A Decent Proposal
In the political atmosphere surrounding Social Security, the best thing that can be done at this time is brainstorming. There simply aren't enough options on the table yet, and it's obvious that no one position has the support of the citizens or their representatives. The President's proposal doesn't make actuarial and financial sense, nor does the Democrats' assertion that it is not yet time to act on Social Security hold water.So what do we need? Ideas. Lots of ideas. Here are mine:
First off, what are our goals for Social Security? I see two: to eliminate senior poverty and to provide a mandated pension to force people to save some of their earnings. Social Security is currently straddling the line between a welfare program for the elimination of poverty and a pension account. If we split these two purposes up and make them financially independent, we can make each work on its own.
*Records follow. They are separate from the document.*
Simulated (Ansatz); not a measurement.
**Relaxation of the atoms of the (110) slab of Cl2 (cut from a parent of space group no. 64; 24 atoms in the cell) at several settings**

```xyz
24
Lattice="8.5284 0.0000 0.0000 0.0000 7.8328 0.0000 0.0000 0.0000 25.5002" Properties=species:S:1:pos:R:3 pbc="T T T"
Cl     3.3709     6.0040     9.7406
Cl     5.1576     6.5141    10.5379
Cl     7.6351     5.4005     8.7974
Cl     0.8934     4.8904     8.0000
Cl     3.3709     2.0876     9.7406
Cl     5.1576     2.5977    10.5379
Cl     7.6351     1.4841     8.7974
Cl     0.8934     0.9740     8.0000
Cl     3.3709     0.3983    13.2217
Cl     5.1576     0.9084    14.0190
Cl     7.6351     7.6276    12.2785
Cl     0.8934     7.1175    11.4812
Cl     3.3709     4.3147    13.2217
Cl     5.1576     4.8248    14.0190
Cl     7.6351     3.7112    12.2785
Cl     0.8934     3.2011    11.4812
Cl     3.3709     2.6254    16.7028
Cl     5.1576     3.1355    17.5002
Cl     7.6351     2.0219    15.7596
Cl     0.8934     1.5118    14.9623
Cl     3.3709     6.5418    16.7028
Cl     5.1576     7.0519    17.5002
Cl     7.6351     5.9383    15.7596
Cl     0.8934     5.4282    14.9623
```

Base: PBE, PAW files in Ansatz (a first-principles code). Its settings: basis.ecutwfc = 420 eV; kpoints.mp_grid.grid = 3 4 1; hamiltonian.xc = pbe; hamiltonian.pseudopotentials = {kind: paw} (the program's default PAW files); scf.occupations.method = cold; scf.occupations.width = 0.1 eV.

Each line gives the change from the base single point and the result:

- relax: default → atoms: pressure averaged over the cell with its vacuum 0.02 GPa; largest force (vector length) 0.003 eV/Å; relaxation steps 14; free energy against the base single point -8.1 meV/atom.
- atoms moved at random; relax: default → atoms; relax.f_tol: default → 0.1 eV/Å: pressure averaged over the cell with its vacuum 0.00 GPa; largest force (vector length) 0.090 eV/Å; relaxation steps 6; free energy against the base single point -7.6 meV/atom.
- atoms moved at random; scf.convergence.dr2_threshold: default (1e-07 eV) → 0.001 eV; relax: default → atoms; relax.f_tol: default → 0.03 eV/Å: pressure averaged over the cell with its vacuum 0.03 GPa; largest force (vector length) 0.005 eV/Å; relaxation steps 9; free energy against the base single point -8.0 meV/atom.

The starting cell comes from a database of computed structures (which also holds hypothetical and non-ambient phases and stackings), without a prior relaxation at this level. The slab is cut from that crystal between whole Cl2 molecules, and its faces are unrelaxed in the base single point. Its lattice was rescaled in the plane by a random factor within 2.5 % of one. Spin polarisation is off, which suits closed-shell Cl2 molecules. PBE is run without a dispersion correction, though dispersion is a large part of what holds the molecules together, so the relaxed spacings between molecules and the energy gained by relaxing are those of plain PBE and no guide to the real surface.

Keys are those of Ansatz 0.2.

The welfare portion (let's call it 'Elder Security') would be means-tested, and would ensure that all seniors receive enough support from the government, in the form of cash, to maintain a basic standard of food and shelter. Accomodation would be made for those who own their own houses but have no income or savings. Elder Security would be received by poor seniors regardless of their contribution to the system. It would be funded by real-time payroll taxes on a flat or progressive scale, unlike SocSec's current regressive tax scale.
The most difficult thing about Elder Security would be the means-testing, but it can be done. This might be a combination of looking at lifetime earnings and disqualifying those who give away their savings to family members or sell their houses to their kids for a dollar, etc. We could count on the smallness of the payments to prevent most seniors from trying to cheat to get it. Also, I would recommend one-time means testing, so that if a retiree decides to go back to work part-time or inherits money he is not penalized by losing his Elder Security benefits. Lastly, it would include a small location adjustment similar to that used by the Federal government for its own employees. This cannot be a perfect system, but with proper avenues for appealing means-test decisions and strong auditing it can achieve our goal of eliminating senior poverty.
The other part of the system would be a pension fund, which would consist of private-contribution accounts. Let's call it "Workers' Pensions". There would be a minimum contribution and a maximum, within which earners could decide how much to save. The savings would be untaxed; the payouts would be taxed as normal income. A variety of savings plans would be available, varying from a safe but tame interest-bearing account (for those who like SocSec as it is) to the equivalent of a mid-risk stock portfolio (for those who want greater return and are willing to accept greater risk). The funds would be the legal possession of Uncle Sam, and thus untouchable by bankruptcy, etc. Shortly before someone retires, some or all of his funds would be transferred to an interest-bearing account to keep them secure. Retirees could decide to keep some of their money in low - or mid-risk accounts if they so desire, but an ample minimum will be held in the safest accounts.
To deal with the uncertainty of age-of-death, retirees would be able to collect benefits at the same steady rate until they passed away, regardless of how long they live. To fund those who live long, those who die young will be subject to a death tax on their pension funds. This tax would be automatically adjusted to meet needs.
This entire system would be phased in over time, so that workers under age 30 would be the only ones expected to live entirely on their pensions. Taxes would be adjusted to meet the Elder Security payments - in the long run, they would be adjusted downward over time as better-off Social Security recipients (the last of whom would retire in 2047) die off. Until 2047, a temporary tax hike would most likely be necessary to meet the costs of baby boomers retiring; this could be achieved by raising or abolishing the $95,000 maximum on payroll taxes.
The retirement age would be set flexibly: recipients of either program could begin withdrawing benefits at age 67 (per current law) or could choose to delay retirement. If they chose the latter, their Elder Security or Workers' Pension payouts would be increased slightly, in accordance with actuarial life-expectation, so that they do not forfeit earnings by working longer. Of course, a 67-year-old could choose to receive Workers' Pension while still working, but our progressive income tax structure would automatically incur a small penalty.
An unavoidable cost of the new program would be added bureaucracy, but that's a necessary part of the package.